For our design for Highnote, a new residential tower for starters in Almere, we came up with a unique feature: a triangular plinth that consists entirely of 'urban rooms'. They are intimate, urban indoor and outdoor spaces, flowing into each other and enticing you to wander through them. Each urban room sparks its own sense of wonder, yet always leaves its use to your imagination.
Along the edges of the entire plot, one continuous colonnade contours the urban room sequence. Its appearance is strong yet abstract, inviting your own interpretation of the spaces it surrounds. Together, the urban rooms create the gradual transition from the buzzing city to the private homes in the tower.
The city of Almere has a quickly rising number of young and starting city dwellers, yet there is still limited housing in its city centre. The municipality aims to turn the centre more sustainable, green and dense. Pedestrians are prioritised: by linking existing and future squares and places with their own characters and functions, a new green walking strip through the city centre is emerging.
Until only recently, there was a stony and barren residual site, lying fallow along one of the city axes to the heart of Almere. The municipality had the ambition to repurpose the site into one of these new urban destinations, merging quality housing for a wide range of starters with healthy living space and unexpected functions that generate new liveliness in public. The plot’s compact, triangular shape raised additional challenges for this desire.
We embraced the plot’s shape and converted its challenge into the design bedrock. With this, we created the opportunity for not just a new landmark in the skyline, but especially an expressive public base, which arouses your curiosity as you pass by and gives back an attractive destination to the city. The urban rooms within are new places to meet up, work, relax, study: they are spaces designed to inspire, fostering you to use them as you see fit. So, characterful yet as versatile as possible, the urban rooms are adaptable to current and future needs.

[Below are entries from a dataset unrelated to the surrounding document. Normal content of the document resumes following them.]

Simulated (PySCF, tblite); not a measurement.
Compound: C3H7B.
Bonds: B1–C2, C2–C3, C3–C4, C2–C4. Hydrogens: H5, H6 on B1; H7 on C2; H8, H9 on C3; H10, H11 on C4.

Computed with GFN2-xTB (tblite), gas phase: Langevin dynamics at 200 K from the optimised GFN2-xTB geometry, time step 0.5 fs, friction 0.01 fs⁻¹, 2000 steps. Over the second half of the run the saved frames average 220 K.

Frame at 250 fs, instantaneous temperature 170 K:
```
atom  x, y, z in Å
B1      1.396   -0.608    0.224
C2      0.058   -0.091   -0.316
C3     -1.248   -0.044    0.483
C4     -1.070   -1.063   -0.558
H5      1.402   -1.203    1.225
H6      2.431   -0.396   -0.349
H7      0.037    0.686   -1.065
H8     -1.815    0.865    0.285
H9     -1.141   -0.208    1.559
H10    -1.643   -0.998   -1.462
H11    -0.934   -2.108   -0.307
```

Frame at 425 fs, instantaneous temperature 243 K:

We conceived the square on the west side to be transparent and open, welcoming the people entering from the city centre. This square, or as we call it the Werf, is set to initially become the site for art installations and public events for residents and the neighbourhood. In parallel, it will co-function as an outdoor workspace for adjacent creative makerspaces to be installed inside. Along the alley lies the Hof — a contrasting, sheltered space through which new walking paths with seating elements wind. This area brings a luscious green garden, providing a space of tranquility and flooded with daylight at certain times of the day. On top of the lower, south-facing volume lies the Dak, a rooftop garden offering the residents their own 450m2, green space to host a birthday party, organise a sports class or just take a break from the hustle and bustle of the city. At the base of the tower, is an internal cultural area with workspaces, to which a café and restaurant will be added this year.
On top of this public programme, the tower volume accommodates 157 homes of which, for the first time in Almere, 67 ‘friends’ apartments for two sharing tenants. On its prominent location next to the city hall, Highnote now marks the entrance to the heart of the city.
The stepped, leaning volume and signature colour make Highnote stand out in Almere's cityscape, with a changing silhouette from all angles. We opted for a monochromatic, soft red concrete facade that seems to shift in colour throughout the day and soothes the rectilinear grid. Each volume has its own facade rhythm, reinforcing the stacked building configuration.
The facade is built with robust concrete columns with deep, angled recesses that create a play of light and shadow. At street level, the facade flows smoothly into the mystical colonnade. We implemented load bearing, prefabricated facade elements throughout, allowing the building to be constructed in a tight timeframe and virtually scaffold-free. Highnote's structure allows the entire building to remain flexible in its configuration, now and in the future.